Now is exactly the wrong moment to be reviewing the state of photonic quantum computing–the field is moving so rapidly, at just this moment, that everything I say here now will probably be out of date in just a few years. On the other hand, now is exactly the right time to be doing this review, because so much has happened in just the past few years, that it is important to take a moment and look at where this field is today and where it will be going.

At the 20-year anniversary of the publication of my book Mind at Light Speed (Free Press, 2001), this blog is the third in a series reviewing progress in three generations of Machines of Light over the past 20 years (see my previous blogs on the future of the photonic internet and on all-optical computers). This third and final update reviews progress on the third generation of the Machines of Light: the Quantum Optical Generation. Of the three generations, this is the one that is changing the fastest.

Quantum computing is almost here … and it will be at room temperature, using light, in photonic integrated circuits!

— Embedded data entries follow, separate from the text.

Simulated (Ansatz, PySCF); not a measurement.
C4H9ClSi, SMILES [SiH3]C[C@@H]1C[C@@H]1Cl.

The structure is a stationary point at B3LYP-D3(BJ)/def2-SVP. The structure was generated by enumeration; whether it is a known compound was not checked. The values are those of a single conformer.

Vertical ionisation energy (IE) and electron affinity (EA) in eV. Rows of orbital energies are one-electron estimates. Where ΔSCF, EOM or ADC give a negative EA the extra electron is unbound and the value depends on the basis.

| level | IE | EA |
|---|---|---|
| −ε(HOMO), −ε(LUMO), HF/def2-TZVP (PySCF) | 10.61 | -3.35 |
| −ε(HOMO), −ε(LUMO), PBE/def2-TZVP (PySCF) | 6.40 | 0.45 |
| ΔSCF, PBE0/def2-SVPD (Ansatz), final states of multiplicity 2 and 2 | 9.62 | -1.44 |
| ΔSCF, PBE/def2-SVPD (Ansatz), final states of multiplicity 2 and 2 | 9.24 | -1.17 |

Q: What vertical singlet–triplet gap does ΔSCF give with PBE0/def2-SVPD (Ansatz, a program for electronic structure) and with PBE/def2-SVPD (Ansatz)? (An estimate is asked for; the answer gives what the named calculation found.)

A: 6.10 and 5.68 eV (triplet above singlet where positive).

## Quantum Computing with Linear Optics

Twenty years ago in 2001, Gerald Mulburn at the University of Queensland, Australia, with Emanuel Knill and Raymond LaFlamme at Los Alamos National Lab, published a revolutionary theoretical paper (known as KLM) in Nature Magazine on quantum computing with linear optics: “A scheme for efficient quantum computation with linear optics” [1]. Up until that time, it was believed that a quantum computer–if it was going to have the property of a universal Turing machine–needed to have at least some nonlinear interactions among qubits in a quantum gate. For instance, an example of a two-qubit gate is a controlled-NOT, or CNOT, gate shown in Fig. 1 with the Truth Table and the equivalent unitary matrix. It clear that one qubit is controlling the other, telling it what to do.

The quantum CNOT gate gets interesting when the control line has a quantum superposition, then the two outputs become entangled.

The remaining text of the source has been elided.